Announcements

The Fall 2008 MAA-NCS Section Meeting was held October 17-18, 2008 at Concordia College in Moorhead, Minnesota.  Executive Committee minutes and Business Meeting minutes are now available. The fall meeting program and fall newsletter are still available.

The Fall 2008 NCS Team Competition will be held for Saturday, November 15, 2008. For  information on deadlines for registration or a listing of last year's top third teams and copies of the problems and solutions, visit the NCS Team Competition page.

It's never too late to nominate!  A call for nominations for the MAA-NCS Meritorious Service Award (deadlines and guidelines) and MAA Distinguished College or University Teaching of Mathematics (deadlines and guidelines) are here!

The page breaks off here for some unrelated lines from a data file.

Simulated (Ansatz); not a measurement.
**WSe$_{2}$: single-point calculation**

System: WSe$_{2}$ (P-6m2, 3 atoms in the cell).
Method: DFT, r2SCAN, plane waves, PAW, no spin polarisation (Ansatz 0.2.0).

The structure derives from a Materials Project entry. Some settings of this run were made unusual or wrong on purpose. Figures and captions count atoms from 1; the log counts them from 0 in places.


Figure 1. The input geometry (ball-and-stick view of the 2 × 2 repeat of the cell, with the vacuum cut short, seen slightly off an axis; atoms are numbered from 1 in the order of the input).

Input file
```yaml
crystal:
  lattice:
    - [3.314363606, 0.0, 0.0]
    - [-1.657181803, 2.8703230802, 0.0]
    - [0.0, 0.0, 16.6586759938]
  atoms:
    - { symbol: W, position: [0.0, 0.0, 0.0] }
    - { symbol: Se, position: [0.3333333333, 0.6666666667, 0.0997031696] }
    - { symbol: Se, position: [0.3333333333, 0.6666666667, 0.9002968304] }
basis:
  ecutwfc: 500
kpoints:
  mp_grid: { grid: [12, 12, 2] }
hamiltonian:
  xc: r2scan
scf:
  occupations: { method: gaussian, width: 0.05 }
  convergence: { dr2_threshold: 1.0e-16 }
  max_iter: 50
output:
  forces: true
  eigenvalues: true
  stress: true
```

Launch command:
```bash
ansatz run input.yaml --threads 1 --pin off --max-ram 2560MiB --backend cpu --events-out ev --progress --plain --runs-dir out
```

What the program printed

Information about the 2009 MAA-NCS Summer Seminar is available!  The seminar is entitled: 

ACTUALLY DOING IT!

A Hands-On Approach to Computational Combinatorial Geometry

with the principal lecturer Professor Jesús De Loera, University of California, Davis and will be held at St. John’s University, Collegeville, MN, July 19-24, 2009.  For more information, see the Summer Seminar page.

Fall 2008 Invited Speakers

Women and Mathematics at the Time of Euler

Betty Mayfield (bio)

Hood College

In 2007 mathematicians around the world focused on All Things Euler: his life, his work, his legacy. We were treated to special conferences, books, papers, posters, a study tour, and sessions at national meetings. We will examine a slightly different topic: female contemporaries of Leonhard Euler (1707 - 1783), some famous, some not so famous. We will look at their lives and their work, at mathematics that was written by and – surprisingly – for women in the time of Euler.

This talk grew out of an experimental summer research project with a group of undergraduate students in the history of mathematics.

Mathematics and Politics

Karen Saxe (bio)

Macalester College

"...democracy is the worst form of government except all those other forms that have been tried from time to time." -- Winston Churchill  

The cornerstone for a democracy is, arguably, the electoral system chosen. How do we elect our president? Are there better alternatives? We will consider mathematical approaches to these questions, and discuss the advantages and disadvantages of the many different electoral systems that are used by democratic countries around the world.